Alpha Natural Resources ended 2014 with $2.2 billion of liquidity

By Paul Deckelman

New York, Feb. 12 – Alpha Natural Resources, Inc. ended 2014 with “strong” total liquidity of about $2.2 billion, its chairman and chief executive officer said Thursday.

The Bristol, Va.-based producer of thermal and metallurgical coal, as well as natural gas, has its sights set on the repayment of two issues of convertible debt that are to come due later this year.

However, it has not yet decided on whether it will use some of its hefty hoard of cash and unused borrowing availability to step into the marketplace and repurchase any of its outstanding bond debt that’s now trading at distressed levels, as are the notes of most other coal-mining companies.

Busy balance sheet moves

During the company’s conference call following its release of results for the 2014 fourth quarter and fiscal year ended Dec. 31, ANR’s chairman and CEO, Kevin S. Crutchfield, declared that “just as our operators are focused on safety and environmental stewardship, our financial team is focused on prudent balance sheet and liquidity management.”

Among the highlights Crutchfield noted was ANR’s reduction in its outstanding 2015 convertible debt by 20% to $154 million from $194 million a year earlier. ANR said in a Securities and Exchange Commission filing in November that during the nine months ended Sept. 30, it had repurchased $21.4 million of its outstanding 2.375% convertibles that will come due on April 15 and about $19 million of its outstanding 3.25% convertibles due this coming Aug.1. ANR funded the repurchases with a portion of the proceeds from last year’s $500 million issue of 7½% senior secured second-lien notes due 2020.

The company’s executive vice president and chief financial officer, Frank J. Wood, said that it expects to pay off the final remaining $45 million of the notes maturing in April and the $109 million of notes maturing in August.

Other financial highlights that Crutchfield mentioned in the area of balance sheet and liquidity management included the $500 million bond deal, which came to market at par this past May after being upsized from $400 million originally, and ANR and its lenders agreeing on amending and extending its senior secured revolving credit facility and establishing a new $200 million accounts receivable securitization facility.

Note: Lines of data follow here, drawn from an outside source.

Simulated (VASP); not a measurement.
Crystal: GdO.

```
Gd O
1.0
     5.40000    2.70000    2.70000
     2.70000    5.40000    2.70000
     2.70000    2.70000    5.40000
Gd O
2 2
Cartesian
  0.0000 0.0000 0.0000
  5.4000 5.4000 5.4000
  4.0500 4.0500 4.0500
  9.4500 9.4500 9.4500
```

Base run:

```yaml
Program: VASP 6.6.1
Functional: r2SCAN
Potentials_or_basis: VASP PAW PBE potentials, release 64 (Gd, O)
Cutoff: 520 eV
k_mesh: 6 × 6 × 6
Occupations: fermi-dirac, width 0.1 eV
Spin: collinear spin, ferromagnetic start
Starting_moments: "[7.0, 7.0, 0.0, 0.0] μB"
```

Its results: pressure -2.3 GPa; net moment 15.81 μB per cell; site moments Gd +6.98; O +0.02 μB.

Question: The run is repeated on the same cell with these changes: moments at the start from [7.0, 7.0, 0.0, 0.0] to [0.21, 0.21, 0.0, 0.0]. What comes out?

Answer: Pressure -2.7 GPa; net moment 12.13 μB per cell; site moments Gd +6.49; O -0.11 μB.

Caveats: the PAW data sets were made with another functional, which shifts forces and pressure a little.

Under the amended terms announced in September, the revolver will have total availability of $894 million, with $276 million set to expire on the facility’s original maturity date of June 30, 2016 and the other $618 million extended through Sept. 30, 2017, carrying a higher interest rate on borrowings.

The new accounts receivable securitization facility meanwhile provides for up to $200 million of standby letters of credit and working capital draws, subject to certain limitations, secured by trade receivables, with funding expected to be available until September 2018.

Wood said that as of the end of the fourth quarter, ANR’s total liquidity was about $2.2 billion. He estimated that the company had nearly $900 million available under the secured credit and accounts receivable securitization facilities, along with cash, cash equivalents and marketable securities of nearly $1.3 billion, including about 6 million shares of Rice Energy Inc. valued at $127 million.

In 2010, ANR had teamed up with Rice, a Canonsburg, Pa.-based independent oil and natural gas company, in a 50/50 joint venture to develop a portion of ANR’s Marcellus Shale natural gas holdings in southwestern Pennsylvania. In December 2013, ANR agreed to exchange its 50% interest in the joint venture, Alpha Shale Resources, for $200 million of Rice common stock and $100 million of cash. ANR subsequently sold 3.5 million of its Rice Energy shares for $91 million in cash.

Crutchfield said that his company “will have the opportunity to dispose of [the remaining Rice shares] at the appropriate time” and is in conversations with Rice on when such a disposition might occur “pretty regularly.”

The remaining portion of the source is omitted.